Disadvantages of Going Public

Disadvantages of Going Public

First, there is the increased risk of being sued by a shareholder. Shareholders can sue anybody for anything, and some people regard public companies as excellent extortion candidates, but unless you are planning on spending all the money you raise on fast cars and faster women, this risk is manageable.

Second, we have the increased costs of getting and maintaining your public listing. If you are going to register with the SEC, you will have continuous legal and accounting bills. You will have to associate with more lawyers, Worse yet, a significant portion of your time will be chewed up on these matters.

Third, you will find that you have a learning curve to master all the regulations connected to being public. You may need to hire a compliance officer, another person in the finance department, and a person just to handle investor relations.

Fourth, while you can apply to the SEC to keep confidential information confidential, your company will stand exposed to the world. Personally, I think this is a good thing! More information means more understanding and cooperation. Your enemies will be there anyway and the information in your disclosure is not all that revealing, as I can tell you from years of stock picking. More onerous is the need for constant disclosure – you have to keep the public up to date.

Fifth, many managers feel that being public forces you into a non-productive short-term, quarter to quarter mindset. Some others feel that the pressure for performance is a good thing and keeps you on your toes. Take your pick.

Sixth, there is beyond doubt some loss of control. This is the result of having public investors and having to look out for their interest, independent directors who represent the public interest, and more regulations.

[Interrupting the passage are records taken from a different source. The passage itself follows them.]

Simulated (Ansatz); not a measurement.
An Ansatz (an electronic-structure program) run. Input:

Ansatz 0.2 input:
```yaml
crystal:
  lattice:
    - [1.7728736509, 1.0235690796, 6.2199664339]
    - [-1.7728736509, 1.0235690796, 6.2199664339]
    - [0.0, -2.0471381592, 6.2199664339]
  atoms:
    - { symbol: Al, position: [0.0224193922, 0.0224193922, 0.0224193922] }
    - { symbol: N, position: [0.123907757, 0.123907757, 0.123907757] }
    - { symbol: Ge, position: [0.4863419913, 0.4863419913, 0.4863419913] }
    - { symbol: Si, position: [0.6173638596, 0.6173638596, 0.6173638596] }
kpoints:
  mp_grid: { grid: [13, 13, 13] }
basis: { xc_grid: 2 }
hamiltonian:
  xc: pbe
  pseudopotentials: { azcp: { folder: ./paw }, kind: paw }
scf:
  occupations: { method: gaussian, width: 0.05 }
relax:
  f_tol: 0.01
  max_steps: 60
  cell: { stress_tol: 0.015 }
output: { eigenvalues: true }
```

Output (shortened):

I warn you that dissident shareholders can be a pain in the neck. You have to consider whether having hundreds or thousands of new allies who are rooting for you in the form of friendly shareholders is worth tolerating dissident shareholders who criticize every move for no good reason.

You may also lose control if you do not create anti-takeover provisions and find yourself the target of a hostile takeover.

Seventh, you will be exposed to short sellers and their smear campaigns. If your stock goes to a large valuation out of alignment with your underlying value, and has a large market valuation, it may be a target for short sellers. This is especially true for companies with negative cash flow. The shorts will be looking at the amount of cash you have and dividing it by the amount of cash you burn each month. They will then know how long you can survive if you get no new money. They may do this despite the fact you are burning cash to develop valuable assets and business.
The short sellers, if they are of the aggressive kind, will start a smear campaign to stop you from raising money. They many slander you to customers so that you lose business. They will also hire people to slander you on the stock chat sites.

(Take heart, however. Read my book “How the Shorts Raid Your Stock, Destroy Your Company and What to Do About It” and discover that you survive and prosper despite these attacks.)

Your Call to Move Ahead

What you have to decide is that your need for capital, your desire for personal wealth, your desire to offer stock options to new talent, is worth the effort.